The company is expected to hit the ASX on December 9 with a market cap of $143.5 million after raising $30 million in an IPO at $1.20 a share.

The company says it has has set out to transform education using big data, artificial intelligence and a scaleable platform for delivering quality tutoring.

Classroom learning is much the same as it was 30 years ago, Cluey chief executive Mark Rohald told Stockhead last week.

“It feels very stuck in an industrial model,” he said. “That doesn’t make sense.”

The company has 620 tutors that have over 154,000 sessions since launch in July 2018. It tutors Australian year 2-12 students in live one-on-one and small group sessions.

Rohald said that more than 100,000 datapoints are tracked during each session to improve the learning experience for students and parents.

All sessions are recorded for quality-assurance purposes and parents receive regular progress reports.

In a traditional tutoring session, “you have no idea what they’re up to. You pay and you pray,” Rohald said.

The tutoring costs $80 a week for individual sessions or $45 a week for small group sessions, he said.

“It’s affordable to parents, it’s tutoring for the masses, and most of them consume it on an ongoing learning plan,” he said.

Online sessions were up 364 per cent in FY20 compared to FY19, and up 338 per cent in the first quarter of FY21, compared to the previous quarter.

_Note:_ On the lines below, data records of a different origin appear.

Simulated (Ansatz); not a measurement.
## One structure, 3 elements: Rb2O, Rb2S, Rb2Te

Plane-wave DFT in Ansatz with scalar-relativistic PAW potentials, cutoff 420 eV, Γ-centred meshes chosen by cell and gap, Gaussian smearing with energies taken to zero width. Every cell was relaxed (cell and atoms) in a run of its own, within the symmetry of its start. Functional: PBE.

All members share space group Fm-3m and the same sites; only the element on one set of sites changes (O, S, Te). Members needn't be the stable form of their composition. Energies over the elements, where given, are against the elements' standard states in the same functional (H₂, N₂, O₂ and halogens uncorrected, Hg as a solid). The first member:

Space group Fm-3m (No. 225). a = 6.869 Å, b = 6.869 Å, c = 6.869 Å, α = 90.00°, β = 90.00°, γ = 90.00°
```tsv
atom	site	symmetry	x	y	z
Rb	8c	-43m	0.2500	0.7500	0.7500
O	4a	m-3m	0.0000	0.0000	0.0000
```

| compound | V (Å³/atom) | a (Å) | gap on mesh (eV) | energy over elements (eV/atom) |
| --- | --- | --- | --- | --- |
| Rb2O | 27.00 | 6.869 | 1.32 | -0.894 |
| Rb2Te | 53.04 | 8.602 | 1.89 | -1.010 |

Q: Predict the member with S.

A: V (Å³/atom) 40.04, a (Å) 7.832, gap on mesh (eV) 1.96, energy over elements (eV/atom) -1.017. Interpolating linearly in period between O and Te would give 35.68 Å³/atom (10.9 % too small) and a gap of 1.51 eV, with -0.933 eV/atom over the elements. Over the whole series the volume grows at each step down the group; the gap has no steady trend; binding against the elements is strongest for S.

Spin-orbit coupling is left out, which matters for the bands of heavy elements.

Cluey reported $4.9 million in revenue in FY20, up 441 per cent from the $900,000 it made the year before. It suffered a $16.5 million loss, up from $12 million.

The company is forecasting a 218 per cent revenue growth this financial year.

Cluey might enter the UK market at some point, but that’s at least 12 months away, Rohald said. It sees opportunity in Australia, given that an estimated 40 per cent of the four million schoolchildren here have used or considered using tutoring services.

“We are growing at an enormous rate, and we want to make sure we’re not distracted,” he said.

“It’s a good position to be in, as we just get better and better as we scale faster and faster.”